Know Your Audience
I would say that it depends on your client. If your client is a consumer/business using your software as a service, bear in mind that they care little about the technical aspects. If you were selling a POS ("Point of Sale" - something like a grocery checkout program) program, you might list features like so:
- Can process credit cards at lightspeed.
- Can scan users faces and bill them using the unique creases on their foreheads.

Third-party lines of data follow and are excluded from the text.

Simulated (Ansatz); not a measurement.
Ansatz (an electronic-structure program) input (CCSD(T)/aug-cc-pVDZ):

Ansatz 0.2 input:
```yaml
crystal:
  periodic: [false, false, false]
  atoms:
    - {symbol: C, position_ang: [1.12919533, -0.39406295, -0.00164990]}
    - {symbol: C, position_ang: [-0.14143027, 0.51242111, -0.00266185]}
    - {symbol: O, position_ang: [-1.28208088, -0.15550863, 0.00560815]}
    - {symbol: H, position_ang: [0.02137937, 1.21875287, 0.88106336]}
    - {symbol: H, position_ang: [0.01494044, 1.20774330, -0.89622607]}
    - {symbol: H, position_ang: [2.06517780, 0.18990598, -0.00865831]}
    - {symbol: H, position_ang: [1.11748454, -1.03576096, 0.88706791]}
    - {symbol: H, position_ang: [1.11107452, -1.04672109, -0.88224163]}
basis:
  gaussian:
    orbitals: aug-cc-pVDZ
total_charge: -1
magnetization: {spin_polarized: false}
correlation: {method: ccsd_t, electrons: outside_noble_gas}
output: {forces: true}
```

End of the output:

- Can convince customers to buy the candy at the counter on impulse
If you were selling this to a technical client, for say, integration with another product, you might consider discussing the technical aspects. For example (I'm not a Java programmer, so excuse any mistaken false promises, I'm being facetious):
- Can process a hundred threads in under thirty nanoseconds
- Can process credit cards across securely using the algorithm.
Know Your Subject
Since you seem to be leaning towards the technical side, you might want to list the programming paradigms that you use and some of the highlights of the architecture of your program. If I were presenting one of my iPhone apps, for example, I'd almost surely mention the Model-View-Controller paradigm.
I may also mention the delegation patterns used. You may want to discuss particular modularization or inheritance patterns as well as frameworks that you use.
Remember, regardless of what goes in to the presentation: if you don't know how your program works, you can't share that information with others.
Structure Your Presentation
I'd start with a bulleted list and go through the bullets one by one. If you're having trouble with layout and such, use a template that comes with Powerpoint. If you're looking for inspiration for structuring your presentation, take a look at any one of Apple's presentations. You can watch a keynote, or a technology demo. Those are done really well.